For work done problems,
If the problem involves two individuals, use this formula:
t=(m1*m2)/(m1+m2)
Here,
t= Total time taken if all individuals work together to complete the work.
m1= Time taken by the first individual to do the work alone.
m2= Time taken by the second individual to do the work alone.
Time & Work
Work is always considered as an entire value or one. There exists an analogy between the time-speed-distance problems and work. Work based problems are more or less related to time speed and distance.
Important Formulae:
1) Work from days:
If a person can do a work in 'n' days, then person's 1 day work = 1 / n
2) Days from work:
If a person's 1 day work is equal to 1/n , then the person can finish the work in 'n' days.
3) Number of Days = Total Work / Work Done in 1 Day
Quick Tricks & Tips:
1) Ratio:
If 'A' is 'x' times as good a workman as 'B', then
a) Ratio of work done by A & B in equal time = x: 1
b) Ratio of time taken by A & B to complete the work = 1: x. This means that 'A' takes (1/xth) time as that of 'B' to finish same amount of work.
For example,
if A is twice good a workman as B, then it means that
a) A does twice as much work as done by B in equal time i.e. A:B = 2:1
b) A finishes his work in half the time as B
2) Combined Work:
a) If 'A' and 'B' can finish the work in 'x' & 'y' days respectively, then
A's one day work = 1/x
B's one day work = 1/ y
(A + B)'s one day work = 1/x + 1/y
Together, they finish the work in xy/ (x+y) days.

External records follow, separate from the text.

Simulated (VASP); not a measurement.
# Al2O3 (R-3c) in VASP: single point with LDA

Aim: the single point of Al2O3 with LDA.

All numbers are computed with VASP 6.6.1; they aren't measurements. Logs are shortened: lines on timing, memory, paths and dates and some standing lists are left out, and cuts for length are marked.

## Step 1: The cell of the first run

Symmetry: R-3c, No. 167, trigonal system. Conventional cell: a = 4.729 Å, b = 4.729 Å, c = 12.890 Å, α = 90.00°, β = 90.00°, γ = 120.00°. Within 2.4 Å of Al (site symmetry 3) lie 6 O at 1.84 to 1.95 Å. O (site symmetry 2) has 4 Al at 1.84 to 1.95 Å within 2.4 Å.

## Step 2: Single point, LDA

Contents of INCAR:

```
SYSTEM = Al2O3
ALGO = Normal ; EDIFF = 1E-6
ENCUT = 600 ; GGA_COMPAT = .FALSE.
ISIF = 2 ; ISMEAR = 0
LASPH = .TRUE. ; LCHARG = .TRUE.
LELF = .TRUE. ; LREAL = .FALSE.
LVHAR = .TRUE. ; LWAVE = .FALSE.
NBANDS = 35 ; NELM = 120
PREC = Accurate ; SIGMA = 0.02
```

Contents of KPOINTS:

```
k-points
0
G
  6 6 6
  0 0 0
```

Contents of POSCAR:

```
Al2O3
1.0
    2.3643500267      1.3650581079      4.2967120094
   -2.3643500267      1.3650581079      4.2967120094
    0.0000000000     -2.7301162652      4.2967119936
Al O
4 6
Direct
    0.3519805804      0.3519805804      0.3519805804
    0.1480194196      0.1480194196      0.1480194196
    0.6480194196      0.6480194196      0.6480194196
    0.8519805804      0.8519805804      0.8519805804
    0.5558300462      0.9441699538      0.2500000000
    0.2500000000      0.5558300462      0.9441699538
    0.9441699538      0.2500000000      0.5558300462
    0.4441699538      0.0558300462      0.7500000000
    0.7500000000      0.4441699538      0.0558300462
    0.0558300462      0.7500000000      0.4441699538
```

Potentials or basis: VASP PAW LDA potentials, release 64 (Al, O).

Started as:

b) If 'A', 'B' & 'C' can complete the work in x, y & z days respectively, then
(A + B+ C) 's 1 day work = 1/x + 1/y + 1/z = (xy + yz + xz) / xyz
Together, they complete the work in xyz / (xy + yz + xz) days.
c) If A can do a work in 'x' days and if the same amount of work is done by A & B together in 'y' days, then
A's one day work = 1/x
(A+B)'s one day work = 1/y
B's one day work = 1/y - 1/x = (x – y)/xy
So, 'B' alone will take xy/(x - y)
d) If A & B together perform some part of work in 'x' days, B & C together perform it in 'y' days and C & A together perform it in 'z' days, then
(A + B)'s one day work = 1/x
(B + C)'s one day work = 1/y
(C + A)'s one day work = 1/z
1/x + 1/y + 1/z = 2(A+B+C)'s 1 one day work
Now, we have at hand (A + B + C)'s one day work = (1/x + 1/y + 1/z) / 2
(A+ B+ C) will together complete the work in 2/ (1/x + 1/y + 1/z) days
If A works alone, then deduct A's work from the total work of B & C to find the time taken by A alone.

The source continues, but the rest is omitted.